Roberts Batson

batson

Trailblazer Award

With the Pride Tourism Network and the Gay Heritage Tour, Emmy nominee Roberts Batson draws upon his wide experience as writer, performer, tour guide, teacher, political strategist, and community activist

For over thirty, years, he has worked to build a strong LGBT community. In the 70s, he provided the leadership to build the foundations of gay politics in Louisiana, becoming Founding Co-Chair of LAGPAC in 1980, and to create the Louisiana State Gay Conference in 1981. Shortly afterwards, he was a founding member of the NO/AIDS Task Force. Over the years he has raised money for all of those organizations, as well as for the Crescent City Coalition, New Orleans Pride, ACLU, PFLAG, AIDSLaw, the LGBT Center of New Orleans, and a number of political candidates.

To help fund local HIV/AIDS and LGBT community organizations in post-Katrina New Orleans, he founded DecaFest, an entertainment festival presented at Labor Day.

Batson was an organizer of the effort to pass a New Orleans gay rights ordinance. He was elected as an openly gay member of the Orleans Parish Democratic Committee and as an openly gay delegate to three Louisiana State Democratic Conventions. His achievements have been recognized with the Outstanding Service in Politics Award from the Louisiana Counil for Equal Rights in 1991, the LAGPAC Founders Commendation in 1995, and the Community Spirit Award in 2006. He was named Honored Citizen by IMPACT News in 1997. That year he was chosen Grand Marshal for the Pride Parade and was voted Man of the Year by the Gay Appreciation Awards.

His knowledge of civil rights and minority culture is manifest in his participation in the restoration of the tomb of civil rights pioneer Homer Plessey in New Orleans St. Louis Cemetery #1, and in his prominence as a writer and lecturer on the essential role of Afro-Caribbean culture in New Orleans history.

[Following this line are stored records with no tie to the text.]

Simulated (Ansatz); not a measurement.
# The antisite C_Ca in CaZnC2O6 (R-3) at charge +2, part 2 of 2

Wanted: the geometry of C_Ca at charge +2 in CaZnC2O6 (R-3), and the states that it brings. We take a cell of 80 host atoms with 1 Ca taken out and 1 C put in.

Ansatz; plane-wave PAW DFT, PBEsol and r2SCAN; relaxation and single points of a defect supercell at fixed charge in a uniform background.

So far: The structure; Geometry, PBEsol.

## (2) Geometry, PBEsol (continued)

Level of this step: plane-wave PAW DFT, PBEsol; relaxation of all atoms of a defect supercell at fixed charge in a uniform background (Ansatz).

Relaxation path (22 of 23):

Batson began his New Orleans tourism career in 1981 as operations director for Meeting New Orleans, a destination management company. While executive director of a tour company in 1984, he became a licensed tour guide. As Assistand Director of Continuing Education at the University of New Orleans, he designed a professional tour guide certification program and wrote the New Orleans history curriculum for their taxi drivers training program.

He is the author of more than 400 published articles on New Orleans history, contemporary culture, and theatre for publications such as Impace News, Time Out, After Dark, Outlines, Gambit Weekly, Around the Clock, Southern Voice, The Louisiana Weekly, Whiz, New Orleans Magazine, Preservation in Print, and glbtq.com. He has received Sigma Delta Chi and Vice Versa journalism awards and the Marigny Bywater Current named him Notable Writer in 2003. The Louisiana Civil Court system has designated him an expert on New Orleans history, an expertise demonstrated in his appearance in a series of documentaries produced by WYES-TV.

Batson’s theatrical credits number over a hundred productions as actor, director, writer, producer, and designer. He appeared in the film “Three in the Attic,” and on national television in the U.S., Canada, and France. His Louisiana Scandals Tour was filmed by the BBC and was seen throughout the world – from Singapore to the Sahara.

Theater administration experience includes apointments as Director of Theatre at Southeastern Louisiana University and as Manager of the New Orleans Municipal Auditorium. In 2001, he became a voting member of the Big Easy Awards Theatre Selection Committee.

His record-breaking show, Amazing Place, this New Orleans is the city’s longest-running one-man play. His performance in the show received a regional Emmy nomination in 2007.

Batson received a Bachelor of Fine Arts and Master’s Degrees in theatre and communications from the University of North Carolina at Chapel Hill and pursuid additional advanced training at Southern Methodis University and LSU-Baton Rouge. He taught at Southeastern Louisiana University and Phillips Junior College, where he also served as Associate Dean.

In 1996, he founded the Bienville Foundation and serves as its president. In 2015 he created the Pride Tourism Network, a cultural tourism project of the Foundation, whose mission is the promote LGBT tourism.

NOAGE is proud to honor Mr. Batson with the first Trailblazer Award for his life-ton service to the LGBT community in New Orleans.